Publications > Technical reports > The Fourth Climate Change Risk Assessment – Independent Assessment (CCRA4-IA) Technical Report

Glossary (CCRA4-IA)

Published:
20 May 2026

Assessment:
CCRA4-IA

Country focus:
UK

Glossary for the Technical Report of the Fourth UK Climate Change Risk Assessment (CCRA4-IA)

Authors: Emily Barker, Tyrone Dunbar, Rachel J. Perks, Madeleine Timmins.

20260319 CCRA4 IA TR Glossary

This publication is available in PDF format at the end of the page >

Adaptation

The process of adjustment to the observed or expected climate and its impacts, in order to moderate harm or exploit opportunities.

AMOC (Atlantic Meridional Overturning Circulation)

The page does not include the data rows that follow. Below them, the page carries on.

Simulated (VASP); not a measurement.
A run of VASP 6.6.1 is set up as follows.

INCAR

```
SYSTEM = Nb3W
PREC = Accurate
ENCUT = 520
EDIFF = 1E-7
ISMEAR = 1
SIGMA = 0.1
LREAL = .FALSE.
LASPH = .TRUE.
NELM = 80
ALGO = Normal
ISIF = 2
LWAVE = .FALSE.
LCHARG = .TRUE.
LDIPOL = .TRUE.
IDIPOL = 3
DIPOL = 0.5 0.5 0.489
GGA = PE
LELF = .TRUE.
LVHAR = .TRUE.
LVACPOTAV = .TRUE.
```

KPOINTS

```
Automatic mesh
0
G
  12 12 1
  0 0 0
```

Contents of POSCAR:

A system of ocean currents in the South and North Atlantic Oceans. This includes well-known currents like the Gulf Stream, which flows from the Gulf of Mexico towards Europe, and lesser-known currents like the Subpolar Gyre (SPG), which flows anticlockwise south of Greenland. The currents transport warm surface waters from the tropics northwards and cold denser waters southwards.

Anthropogenic

Resulting from or produced by human activities.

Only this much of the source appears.